Hayden plans more ball fields

The town of Hayden has plans in the works that could help meet Triple Crown’s need for more ball fields in Northwest Colorado.

Hayden Town Manager Russ Martin said the Hayden Recreation Board has discussed building two new baseball fields east of Hayden Valley Elementary School as early as next summer. The town also hopes to provide another two fields on the same grounds by 2010. Those would add to two existing fields on the west side of the elementary school that are owned by the Hayden School District and used by Triple Crown.

“We want Triple Crown here. In other parts of the valley, it is questionable,” Martin said. “For us, we don’t get as much benefit as Steamboat does, but we do see some benefits.”

Hayden has earmarked $750,000 for the two fields in the draft of its capital improvement plan and has discussed applying for a Great Outdoors Colorado grant next spring that would help fund the field. If the town receives the grant, Martin said construction could start that summer.
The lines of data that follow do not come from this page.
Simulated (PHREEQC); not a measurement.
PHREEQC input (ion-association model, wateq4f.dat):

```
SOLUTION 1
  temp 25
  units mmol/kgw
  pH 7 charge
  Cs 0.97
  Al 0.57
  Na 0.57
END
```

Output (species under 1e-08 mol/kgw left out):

Martin said he has discussed the plan with Triple Crown founder Dave King and Steamboat Springs Chamber Resort Association Vice Presi-dent Sandy Evans Hall. He also hopes Steamboat will help in obtaining grants for the project.

The idea of a sports complex in Dry Creek Park, which is near the Routt County Fairgrounds, first was discussed as a way to meet the recreational needs of Hayden’s growing population, Martin said. But it also would fit nicely into the needs of Triple Crown, which already benefits local businesses in Hayden, he said.

“Our citizens are who we are trying to accommodate. The other part, Triple Crown, we would love to accommodate. If we can do it right, we get two quality things,” Martin said.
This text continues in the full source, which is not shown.